/DIETClassifier-pytorch

DIET Classifier mini implementation on pytorch.

Primary LanguagePython

DIETClassifier - Pytorch

Build Status

DIETClassifier stand for Dual Intent Entity from Transformers which can be used to do intent classification and entities recognition at the same time.

  • Using Huggingface Transformers's BERT architect
  • Wrapped by python, with various implemented functions (reads dataset from .yml, builds and trains model, gives dictionary ouput)

Requirements

  • [transformers] - Library for using transformers models in nlp task
  • [pytorch] - Framework for deep learning task in python
  • [fastapi] - Backend building framework

You can also install all requirement packages by:

git clone https://github.com/WeiNyn/DIETClassifier-pytorch.git
cd DIETClassifier-pytorch/
pip install -r requirements.txt

Demo

You can use demo server to create a server that receive text message and predict intent, entities:

  • Download pretrained model from this link
  • extract "latest_model" to "DIETClassifier-pytorch/"
  • run
uvicorn demo.server:app

Configuration

All project configurations stored in [config.yml] file

model:
    model: latest_model
    tokenizer: latest_model
    dataset_folder: dataset
    exclude_file: null
    entities:
        - working_type
        - shift_type
    intents:
        - WorkTimesBreaches
        - WorkingTimeBreachDiscipline
        - HolidaysOff
        - AnnualLeaveApplicationProcess
        - SetWorkingType
        - TemporarySetWorkingType
        - WorkingHours
        - WorkingDay
        - BreakTime
        - Pregnant
        - AttendanceRecord
        - SelectShiftType
        - LaborContract
        - Recruitment
        - SickLeave
        - UnpaidLeave
        - PaidLeaveForFamilyEvent
        - UnusedAnnualLeave
        - RegulatedAnnualLeave
        - rating
    device: cuda
training:
    train_range: 0.95
    num_train_epochs: 100
    per_device_train_batch_size: 4
    per_device_eval_batch_size: 4
    warmup_steps: 500
    weight_decay: 0.01
    logging_dir: logs/
    early_stopping_patience: 10
    early_stopping_threshold: 0.0001
    output_dir: results/
util:
    intent_threshold: 0.7
    entities_threshold: 0.5
    ambiguous_threshold: 0.2
Attribute Explain
model name of transformers pretrained model or path to local model
tokenizer name of transformers pretrained tokenizer or path to local tokenizer
dataset_folder folder that container dataset files, using rasa nlu format
exclude_file files in folder that will not be used to train
entities list of entities
intents list of intents
synonym synonym list for synonym entities
device device to use ("cpu", "cuda", "cuda:0", etc)
train_range range to split dataset into train and valid set
num_train_epochs number of training epochs
per_device_train/eval_batch_size batch size when train/eval
logging_dir directory to save log file (tensorboard supported)
early_stopping_patience/threshold hyper parameters for early stopping training
output_dir directory to save model while training

Usage

You can use DIETClassifierWrapper for loading, training, predicting in python code:

from src.models.wrapper import DIETClassifierWrapper

config_file = "src/config.yml"
wrapper = DIETClassifierWrapper(config=config_file)

#predict
wrapper.predict(["How to check attendance?"])

#train
#after training, wrapper will load best model automatically
wrapper.train_model(save_folder="test_model")

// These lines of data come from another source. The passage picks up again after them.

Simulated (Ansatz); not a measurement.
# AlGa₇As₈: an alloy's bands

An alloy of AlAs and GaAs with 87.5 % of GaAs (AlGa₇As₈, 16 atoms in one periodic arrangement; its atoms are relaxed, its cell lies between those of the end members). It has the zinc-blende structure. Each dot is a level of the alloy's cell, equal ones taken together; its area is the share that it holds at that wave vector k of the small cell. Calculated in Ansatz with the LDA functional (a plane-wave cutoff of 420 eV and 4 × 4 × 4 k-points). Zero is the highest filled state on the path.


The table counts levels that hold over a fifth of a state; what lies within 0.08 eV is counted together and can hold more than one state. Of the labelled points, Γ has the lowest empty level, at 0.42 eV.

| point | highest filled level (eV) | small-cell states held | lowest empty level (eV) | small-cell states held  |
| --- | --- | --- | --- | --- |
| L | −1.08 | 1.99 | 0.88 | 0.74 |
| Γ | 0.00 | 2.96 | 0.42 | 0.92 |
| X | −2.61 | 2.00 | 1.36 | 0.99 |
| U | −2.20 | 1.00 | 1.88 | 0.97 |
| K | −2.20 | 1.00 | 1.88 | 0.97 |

You can also use DIETClassifier in src.models.classifier as huggingface transformers model

from src.models.classifier import DIETClassifier, DIETClassifierConfig

config = DIETClassifierConfig(model="BERT-base-uncased", 
                              intents=[str(i) for i in range(10)], 
                              entities=[str(i) for i in range(5)])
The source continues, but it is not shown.